Arun Mital (2016) , who combined drone technology with handwoven textiles, orchestrating aerial choreographies that “embroider the sky.” The Gainsborough jury praised his work for “stitching together the ancient and the technological, the domestic and the planetary.”

Anya Mikhailov (2024) , the most recent laureate, whose kinetic sculptures powered by tidal currents made her a figure of global renown almost overnight. Within months, she was appointed to represent Russia at the Venice Biennale, proving once again the Prix’s catalytic force.
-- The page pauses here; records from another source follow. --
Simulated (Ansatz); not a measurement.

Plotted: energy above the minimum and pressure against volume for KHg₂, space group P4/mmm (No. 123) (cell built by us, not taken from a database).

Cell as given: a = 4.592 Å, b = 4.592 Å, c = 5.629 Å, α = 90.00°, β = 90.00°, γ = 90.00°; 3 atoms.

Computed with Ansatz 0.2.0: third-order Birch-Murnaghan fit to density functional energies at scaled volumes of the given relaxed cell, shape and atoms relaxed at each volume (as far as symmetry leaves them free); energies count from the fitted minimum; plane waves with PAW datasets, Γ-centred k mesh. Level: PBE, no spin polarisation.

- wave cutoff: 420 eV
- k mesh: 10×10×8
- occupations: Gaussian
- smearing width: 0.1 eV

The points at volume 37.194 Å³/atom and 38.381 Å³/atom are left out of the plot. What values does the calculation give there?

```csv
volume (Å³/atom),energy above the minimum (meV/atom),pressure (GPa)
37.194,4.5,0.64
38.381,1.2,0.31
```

The Prix has never shied away from controversy. It has been criticized for championing works too ephemeral to be preserved, too performative to be commodified, too radical for museum acquisition committees. Yet precisely this resistance to market assimilation has granted the Gainsborough its aura. To win the prize is to enter into a lineage of experimenters whose contributions may resist immediate comprehension but whose echoes shape the art world for decades to come.

That is why the Prix is said to both “make and break careers.” For some, the sudden spotlight has been blinding, and artists have retreated from the glare. For others, like Doodle Pip, the Gainsborough stage provided a platform from which to leap into global visibility.

As the 2025 shortlist suggests , from Dafydda’s contemplative parkour to Marina Okoye’s textile cartographies , the Gainsborough Art Prix continues its restless search for what art might yet become. It is less a prize than a provocation, a demand that we reconsider not only how art is made, but how it reshapes the way we live, breathe, and move through the world.

CALL FOR ARTISTS: Portraits of John Lennon

CALL FOR ARTISTS: Portraits of John Lennon

The Apothecaries Museum, Camden

The Apothecaries Museum in Camden invites submissions for an extraordinary exhibition exploring one subject in infinite ways: John Lennon. Every piece must be the artist’s personal response to the name, memory, or spirit of John Lennon , whether literal, abstract, digital, conceptual, or performative.

This once-in-a-lifetime exhibition will showcase works by both emerging and established artists. Confirmed participants include:

Hedge Fund , presenting a digital portrait that reimagines Lennon in unexpected colours

Daffyda , a living artwork: walking the entire distance from Abbey Road to Liverpool Airport in memory of Lennon.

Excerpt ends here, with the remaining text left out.